# Ask Uncle Colin: A Horrible-looking Limit

Dear Uncle Colin,

I need to work out $\lim_{x\to\infty} \left\{ \left[ \frac{ 2^{1/x} + 8^{1/x} }{2} \right]^x \right\}$. The textbook says it’s four, but my engineering friends all get different answers. How would you work it out?

- Giving Engineers Real Maths Analysis Is Naive

Hi, GERMAIN, and thanks for your message! This is one I Do Not Like The Look Of – but one I Stumbled On An Answer To.

### What does it remind me of?

Sometimes I think to try a thing, and realise that ‘why I thought to try that thing’ is probably not obvious, even to me. The thing I thought here was “can I make that into a hyperbolic function?”. The hint was the 2 on the bottom, which reminded me of sinh and cosh. The numbers on top are evenly spaced (geometrically!) around 4, as well - so it struck me as a thing to try.

(I also thought to expand the top binomially, before you start thinking I’m a genius or something. Not all of my ideas work.)

### Manipulating towards $\cosh(z)$

Just looking at the inner square bracket, $\left[ \frac{ 2^{1/x} + 8^{1/x} }{2} \right]^x$, I’m going to pull out $4^{1/x}$ and see what happens:

I get $\left[ 4^{1/x} \cdot \frac{ 2^{-1/x} + 2^{1/x}}{2} \right]^x$, which is $4 \left[ \frac{e^{-\ln(2) / x} + e^{\ln(x)/x}}{2}\right]^x$, or $4\cosh^x\left(\frac{\ln(2)}{x}\right)$.

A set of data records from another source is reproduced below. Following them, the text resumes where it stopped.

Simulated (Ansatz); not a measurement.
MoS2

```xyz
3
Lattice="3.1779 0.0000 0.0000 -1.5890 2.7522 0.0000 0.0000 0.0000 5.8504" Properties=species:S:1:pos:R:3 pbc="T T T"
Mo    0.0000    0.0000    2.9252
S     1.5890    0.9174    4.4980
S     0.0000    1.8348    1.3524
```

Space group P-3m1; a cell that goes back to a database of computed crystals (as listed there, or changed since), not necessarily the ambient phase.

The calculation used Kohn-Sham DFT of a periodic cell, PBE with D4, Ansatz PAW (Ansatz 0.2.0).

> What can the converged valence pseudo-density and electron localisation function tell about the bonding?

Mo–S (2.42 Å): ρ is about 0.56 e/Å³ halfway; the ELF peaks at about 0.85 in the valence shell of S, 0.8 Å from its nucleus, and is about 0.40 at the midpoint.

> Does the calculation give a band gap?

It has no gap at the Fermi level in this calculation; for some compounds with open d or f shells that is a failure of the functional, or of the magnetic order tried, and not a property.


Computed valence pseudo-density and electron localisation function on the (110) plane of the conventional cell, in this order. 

Now the question is, what happens to $\cosh^x\left(\frac{\ln(2)}{x}\right)$ as $x$ goes to infinity. Ideally, it’ll be 1 - but how do we show that?

### In the limit

$\cosh(z)$ is an even function - which means its power series around $z=0$ consists only of even powers of $z$ - and it starts $1 + kz^2 + \dots$ for some constant of $k$ that I could work out, but won’t.

Here, I’m letting $z = \frac{\ln(2)}{x}$, which means that $\cosh(z)$ is $1 + k \frac{[\ln(2)]^2}{x^2} + \dots$, and that the first terms of $\cosh^x(z)$ are $1 + k\frac{[\ln(2)]^2}{x^2} + \dots$, which goes to 1 as $x$ goes to infinity.

We’ve still got the 4 we pulled out earlier, so our answer is $4\times 1 = 4$.

I suspect there are more rigorous ways to do the last part - but this is the way that made sense to me. I hope it helps!